Page MenuHomePhabricator

New Kubernetes nodes may end up with no Pod IPv4 block assigned
Open, MediumPublic

Description

The following situation was encountered after adding two new nodes to staging-eqiad (T293729):

The staging clustes have an IPv4 IPPool of 10.64.75.0/24 with the default block size of /26 which should, in theory, should allow for 4 nodes with one /26 block each. Unfortunately each of the existing nodes (kubestage100[12]) currently has 2 IP blocks assigned with leaves the new nodes (kubestage100[34]) without an IP block. This is not bad per se as it just means that both nodes had to take > 64 Pods at some point during their lifetime which is the case when one node is down (at time of writing, there are ~90 Pods running in staging).
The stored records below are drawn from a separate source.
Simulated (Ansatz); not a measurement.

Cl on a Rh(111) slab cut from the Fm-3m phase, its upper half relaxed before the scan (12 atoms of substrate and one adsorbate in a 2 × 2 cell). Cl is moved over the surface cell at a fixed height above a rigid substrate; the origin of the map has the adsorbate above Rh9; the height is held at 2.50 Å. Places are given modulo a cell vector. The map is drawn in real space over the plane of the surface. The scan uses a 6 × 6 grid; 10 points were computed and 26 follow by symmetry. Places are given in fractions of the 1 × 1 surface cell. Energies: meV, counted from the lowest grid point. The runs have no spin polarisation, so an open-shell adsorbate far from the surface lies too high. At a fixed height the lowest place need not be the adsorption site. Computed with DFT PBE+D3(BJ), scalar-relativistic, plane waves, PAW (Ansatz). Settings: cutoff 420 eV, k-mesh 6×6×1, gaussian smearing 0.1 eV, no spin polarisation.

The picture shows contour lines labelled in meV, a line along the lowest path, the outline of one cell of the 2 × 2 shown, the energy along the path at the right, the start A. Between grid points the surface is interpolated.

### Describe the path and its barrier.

As a consequence of that, workload scheduled to the new nodes borrow IP's from the pools of kubestage100[12] which leads to broken Pod IP routes on the node the IP was borrowed from.
In this particular case, kubestage1003 borrowed 10.64.75.0 from kubestage1001, leading to kubestage1001 blackholing traffic to that Pod IP (it blackholes prefixes that it is authoritative for and relies on having specific routes for each Pod it hosts):

root@kubestage1003:~# ip route
default via 10.64.16.1 dev eno1 onlink
10.64.16.0/22 dev eno1 proto kernel scope link src 10.64.16.55
10.64.75.0 dev calidda3b144ba9 scope link

root@kubestage1001:~# ip route
default via 10.64.0.1 dev eno1 onlink
10.64.0.0/22 dev eno1 proto kernel scope link src 10.64.0.247
blackhole 10.64.75.0/26 proto bird
10.64.75.4 dev cali21fc9e9645e scope link
[...]
# But no explicit route for 10.64.75.0/32

According to calico docs, this is the default behavior:

[...] If there are no more blocks available then the host can take addresses from blocks allocated to other hosts. Specific routes are added for the borrowed addresses which has an impact on route table size.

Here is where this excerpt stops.